Data access using storage handlers (deprecated)
To execute Pig programs directly on data that is stored in Cassandra, use one of the DataStax Enterprise storage handlers.
Hadoop is deprecated for use with DataStax Enterprise. DSE Hadoop and BYOH (Bring Your Own Hadoop) are deprecated. Pig is also deprecated and will be removed when Hadoop is removed.
The DataStax Enterprise Pig driver uses the Cassandra File System (CFS) instead of the Hadoop distributed file system (HDFS). Apache Cassandra, on the other hand, includes a Pig driver that uses the Hadoop Distributed File System (HDFS).

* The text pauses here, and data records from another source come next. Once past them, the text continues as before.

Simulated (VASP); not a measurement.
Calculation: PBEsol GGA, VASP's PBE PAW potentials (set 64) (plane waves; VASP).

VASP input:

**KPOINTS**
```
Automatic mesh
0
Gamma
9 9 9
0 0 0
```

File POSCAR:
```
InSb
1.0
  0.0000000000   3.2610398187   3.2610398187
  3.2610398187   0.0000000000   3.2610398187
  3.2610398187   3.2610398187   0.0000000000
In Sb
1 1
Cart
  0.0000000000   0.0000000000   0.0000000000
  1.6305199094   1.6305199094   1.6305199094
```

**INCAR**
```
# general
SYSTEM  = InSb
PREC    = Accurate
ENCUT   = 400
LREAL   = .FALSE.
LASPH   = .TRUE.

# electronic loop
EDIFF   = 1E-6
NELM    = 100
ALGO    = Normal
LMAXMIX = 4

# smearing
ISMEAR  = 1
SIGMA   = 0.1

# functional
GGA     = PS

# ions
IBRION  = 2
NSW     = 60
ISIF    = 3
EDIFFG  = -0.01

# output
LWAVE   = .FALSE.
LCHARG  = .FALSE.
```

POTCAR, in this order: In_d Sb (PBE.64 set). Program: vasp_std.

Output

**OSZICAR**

To execute Pig programs directly on data stored in Cassandra, you use one of the DataStax Enterprise storage handlers:
Table Format | Storage Handler | URL | Description |
---|---|---|---|
CQL | CqlNativeStorage() | cql:// | Use with DataStax Enterprise 4.7 and later. |
CQL | CqlStorage() | cql:// | Deprecated. |
storage engine | CassandraStorage() | cassandra:// | Deprecated. |
Migrating compact tables with clustering columns to CqlNativeStorage format
The CqlNativeStorage handler uses native paging through the DataStax Java driver to communicate with the underlying Cassandra cluster. To use applications that have compact tables with clustering columns in the CqlStorage format, you need to migrate tables to the CqlNativeStorage format. Attempting to run Pig commands on compact tables in the CqlStorage format results in an exception. You can, however, run Pig commands on non-compact tables in the CqlStorage format.- Identify Pig functions that interact with compact tables in CqlStorage
format. For example, suppose you identify a command that adds logic to load
the data to a Pig relation from the compact table tab in keyspace
ks.
x = LOAD 'cql://ks/tab' USING CqlStorage(); -- Old function
x = LOAD 'cql://ks/tab' USING CassandraStorage(); -- Old function
- Change CqlStorage() or CassandraStorage() to USING
CqlNativeStorage().
x = LOAD 'cql://ks/tab' USING CqlNativeStorage(); -- New function
URL format for CqlNativeStorage
The URL format for CqlNativeStorage is:
cql://[username:password@]keyspace/table[?
[page_size=size]
[&columns=col1,col2]
[&output_query=prepared_statement_query]
[&cql_input=prepared_statement_query]
[&where_clause=clause]
[&split_size=size]
[&partitioner=partitioner]
[&use_secondary=true|false]]
[&init_address=host]
[&native_port=port]]
- page_size -- the number of rows per page
- columns -- the select columns of CQL query
- output_query -- the CQL query for writing in a prepared statement format
- input_cql -- the CQL query for reading in a prepared statement format
- where_clause -- the where clause on the index columns, which needs URL encoding
- split_size -- number of rows per split
- partitioner -- Cassandra partitioner
- use_secondary -- to enable pig filter partition push down
- init_address -- the IP address of the target node
- native_port -- the listen address of the target node
- page_size -- the number of rows per page
- columns -- the select columns of CQL query
- output_query -- the CQL query for writing in a prepared statement format
- where_clause -- the where clause on the index columns, which needs URL encoding
- split_size -- number of rows per split
- partitioner -- Cassandra partitioner
- use_secondary -- to enable pig filter partition push down
- init_address -- the IP address of the target node
- rpc_port -- the listen address of the target node
Working with legacy Cassandra tables
Use the CqlNativeStorage() handler and cfs:// URL to work with Cassandra tables that are in the storage engine (CLI/Thrift) format in Pig. Legacy tables are created using Thrift, CLI, or using the WITH COMPACT STORAGE directive in CQL. Thrift applications require that you configure Cassandra for connection to your application using the rpc connections instead of the default native transport for CqlNativeStorage connection.